How Do People Get Rich From Trading Stocks?
Probably not! 98% of all day traders lose all their money in the first two years. As to long term investors, the usual assumption is that people will make a certain return like 5% or 10% per year on their invested money. Don’t believe it! In my experience with dozens of high net worth clients, it is just as likely that they will lose their money on investments.
There are a lot of “advisors” on the net who will put you in lousy deals. Why? They get the best commissions on sale of crap. That is why they recommend the worst possible “investments” to you. It took me a long time to catch on that stock brokers and bankers were never looking after in my best interests. They were looking out for #1 (themselves!) Plus, the average person informed by TV programs and newsletters always buys all the wrong stocks: Usually at an all time highs, “when things couldn’t get any better” and he sells everything at market bottoms when he hears that “Things are bad, but will get worse.” The typical “investor” sells when there is a sudden drop or panic and the pundits are proclaiming gloom, doom and the end of the word as we knew it.
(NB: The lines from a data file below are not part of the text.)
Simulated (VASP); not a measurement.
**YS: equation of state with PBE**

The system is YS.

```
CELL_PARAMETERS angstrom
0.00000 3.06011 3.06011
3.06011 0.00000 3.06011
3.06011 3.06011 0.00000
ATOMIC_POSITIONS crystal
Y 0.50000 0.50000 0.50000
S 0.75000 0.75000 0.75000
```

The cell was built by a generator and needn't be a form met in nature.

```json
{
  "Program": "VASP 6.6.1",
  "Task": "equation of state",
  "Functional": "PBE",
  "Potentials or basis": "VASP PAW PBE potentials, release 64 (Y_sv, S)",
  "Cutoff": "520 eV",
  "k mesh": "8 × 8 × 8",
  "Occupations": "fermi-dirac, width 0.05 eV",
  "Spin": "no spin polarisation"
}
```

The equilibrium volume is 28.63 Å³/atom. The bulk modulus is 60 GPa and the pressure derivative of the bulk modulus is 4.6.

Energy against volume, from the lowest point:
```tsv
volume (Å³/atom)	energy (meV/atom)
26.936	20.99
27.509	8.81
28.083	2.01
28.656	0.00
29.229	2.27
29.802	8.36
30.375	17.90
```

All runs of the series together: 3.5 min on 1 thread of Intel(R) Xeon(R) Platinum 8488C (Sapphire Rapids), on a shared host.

Usually most securities that are promoted for you are the worst investments, but they may be the only ones you hear about. I get hundreds of these tempting “click bait” offers in my spam every day. The ads are very well written and convincing. But they provide less than worthless advice. Even with bank deposits, many banks fail. All companies go out of business, eventually. All your saving and investing will probably be totally worthless a few decades from now in our current inflationary environment. Either you start your own business, have a profession like MD, Lawyer, CPA, etc or you will never end up rich. Any exceptions? Sure! Maybe .001% of corporate employees who get top jobs gets “golden parachutes” & can sock away enough to retire rich. Sure, one in a hundred people will hit it lucky on an obscure stocks…. There are lots of horses in a horserace, but only one wins. Same in the stock market. Bonds only offer a guaranteed loss of purchasing power. To have a million dollars in assets in 1935 was to be very rich: Limo, cook, chauffeur, maid, big 5th Avenue apartment in New York City, winter estate in Palm Beach, and the best private schools for your kids. To have that today, you’d need closer to $100 million. Add a decent yacht and a jet plane and you’d need $200 million USA dollars in assets. Probably in another 30 years, you’d have to add another couple of zeros. Why? Inflation affects all paper money & makes it a bit more worthless every year. I just visited Chile where you need 700 of pesos to buy one USA dollars worth of anything. Similar in Russia where one ruble used to be equal to USA dollar.
Many of my own stock picks are down 80% from their peaks of a few years ago. And I am one of the better stock pickers and investors. Bonds bought today will be down even further if and when interest rates go from 1–2% to where they should be 8–9%. That would be 3–4% above inflation. When people cite “average returns” in the stock market, they always omit the substantial number of corporations that go out of business & die. Remember that investors like Warren Buffet didn’t get rich by investing their own money in the stock market. He used investor money and leverage (borrowed money) to get into deals where he controlled or at least had a major say in the outcome. Purely passive investors put control in the hands of often incompetent others. A certain wealthy guy we read about every day had a long history of putting his passive investors into lousy casino deals where they lost big, but he came out of many bankruptcies smelling like a rose. Bottom Line: Saving & investing “paper money assets like stocks & bonds” only guarantees your future poverty. If you must make passive investments, real estate, gold & solid stuff like that is what to invest in. Having a profession or business that fills needs and makes you a profit on goods or services is the only way to stay ahead of the game.